Style Guide for Grupo de Ecología y Conservación de Islas

Commit Messages

The following guidelines define how to write effective commit messages.

  • Start with an emoji from the Gitmoji standard to indicate the type of change.
  • Follow the emoji with an imperative verb (e.g., “Add”, “Fix”, “Refactor”).
  • Describe why the change was made, not just what was changed.
  • Prioritize explaining why over what.
  • Limit each line to ≤ 80 characters.
  • The first line must be a complete sentence and act as a summary.
  • Separate the summary from the body with a blank line.
  • The body should consist of well-formed paragraphs.
  • The message length is unrestricted if needed for clarity.
  • Prefer many small commits over few large ones.

Repository Content Rules

  • Only plain text files may be committed (csv, json, svg, tex, txt, etc.).
  • Binary files are not allowed, except under strict conditions (see below).
  • Files must not exceed 1 MB or ~10,000 lines of code.
  • Prefer svg over any binary image format.
  • Binary images are allowed only if:
    • They are required for application functionality, and
    • Their largest dimension is ≤ 256 pixels.
  • Any exception must be explicitly agreed upon.

Repository Structure (Class 3)

This structure is required for Class 3 repositories. There is currently no defined standard for other repository classes.

The structure is inspired by Cookiecutter Data Science. Changes must be validated against that reference to avoid contradictions.
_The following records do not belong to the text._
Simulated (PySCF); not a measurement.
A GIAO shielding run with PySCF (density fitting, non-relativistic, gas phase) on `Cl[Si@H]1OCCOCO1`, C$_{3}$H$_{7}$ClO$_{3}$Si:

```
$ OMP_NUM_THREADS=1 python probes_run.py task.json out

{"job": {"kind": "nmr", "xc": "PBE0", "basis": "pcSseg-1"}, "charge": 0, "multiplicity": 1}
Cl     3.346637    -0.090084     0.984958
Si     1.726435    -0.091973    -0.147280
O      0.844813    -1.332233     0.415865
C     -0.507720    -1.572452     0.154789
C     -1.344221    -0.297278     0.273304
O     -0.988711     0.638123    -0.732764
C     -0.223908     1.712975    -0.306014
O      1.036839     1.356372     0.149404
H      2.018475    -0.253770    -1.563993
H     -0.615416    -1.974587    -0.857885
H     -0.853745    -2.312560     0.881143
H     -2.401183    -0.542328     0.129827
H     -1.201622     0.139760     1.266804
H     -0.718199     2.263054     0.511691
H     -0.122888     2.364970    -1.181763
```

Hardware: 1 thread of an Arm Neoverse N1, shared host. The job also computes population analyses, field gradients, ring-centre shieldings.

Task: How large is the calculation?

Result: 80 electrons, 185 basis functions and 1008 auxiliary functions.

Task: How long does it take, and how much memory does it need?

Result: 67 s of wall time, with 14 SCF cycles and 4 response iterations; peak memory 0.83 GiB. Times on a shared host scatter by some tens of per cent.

├── Dockerfile         <- Required to build the repository image using
│                         `docker build`
├── Makefile           <- Instructions to create reports or results using Make
├── README.md          <- Contains an ordered list of the expected project outputs
│                         and is the only source that defines the required work
├── analyses.json      <- Describes the relationships between files (data, reports,
│                         results, scripts, etc.) of each analysis
├── bitbucket-pipelines.yml  <- Bitbucket Pipeline configuration file
├── data/
│   ├── external/      <- Third-party data
│   ├── processed/     <- Processed data shaped to meet the requirements of
│   │                     modules and packages for statistical analysis and modeling.
│   │                     Also includes intermediate results not directly included
│   │                     in the report, such as KML and SHP files.
│   └── raw/           <- Original, immutable raw data from GECI
│
├── docs/              <- Documentation for analysts
├── notebooks/         <- Jupyter notebooks
├── references/        <- Articles, books, and notes relevant to the project and
│   │                     to the results being produced. This includes the articles
│   │                     cited in the reports we generate
│   ├── references.bib <- Reference file for LaTeX in BibTeX format
│   └── references.md  <- List of references with descriptions and hyperlinks in
│                         Markdown
│
├── renv.lock          <- Record of installed R packages and their versions. This
│                         file is generated with the `renv` package and is equivalent
│                         to the `requirements.txt` file generated with `pip freeze`
├── reports/           <- Reports and presentations intended for the corresponding
│   │                     project director. Preferred source formats for reports are
│   │                     LaTeX and Markdown. Plain text formats are preferred to
│   │                     enable version control. Reports are delivered in PDF format
│   │                     or, if required by the Director, Pandoc is used to convert
│   │                     them to Word.
│   ├── figures/       <- Figures included in analysis reports
│   ├── non-tabular/   <- Non-tabular results included in analysis reports
│   └── tables/        <- Tables included in analysis reports
│
├── requirements.txt   <- Lists the requirements to set up the environment for
│                         analysis, for example it can be generated with:
│                         `pip freeze > requirements.txt`
├── src/               <- Scripts used in this project
└── tests/             <- Tests that verify the reproducibility of results


Project Core Configuration

Makefile

The Makefile must contain three sections:

  1. all phony target: Lists all primary outputs defined in analyses.json.
  2. Per-result blocks: Variable declarations, rules for main targets, rules for dependencies, and phony rules for dependencies.
  3. General-purpose phony rules.

README.md

  • Acts as the authoritative description of required work.
  • Must define expected outputs clearly and completely.
  • Contains an ordered list of the expected project outputs.

analyses.json

  • Describes the relationships between files (data, reports, results, scripts, etc.) of each analysis.

Project Components

Data

  • Follow the structure defined in data/.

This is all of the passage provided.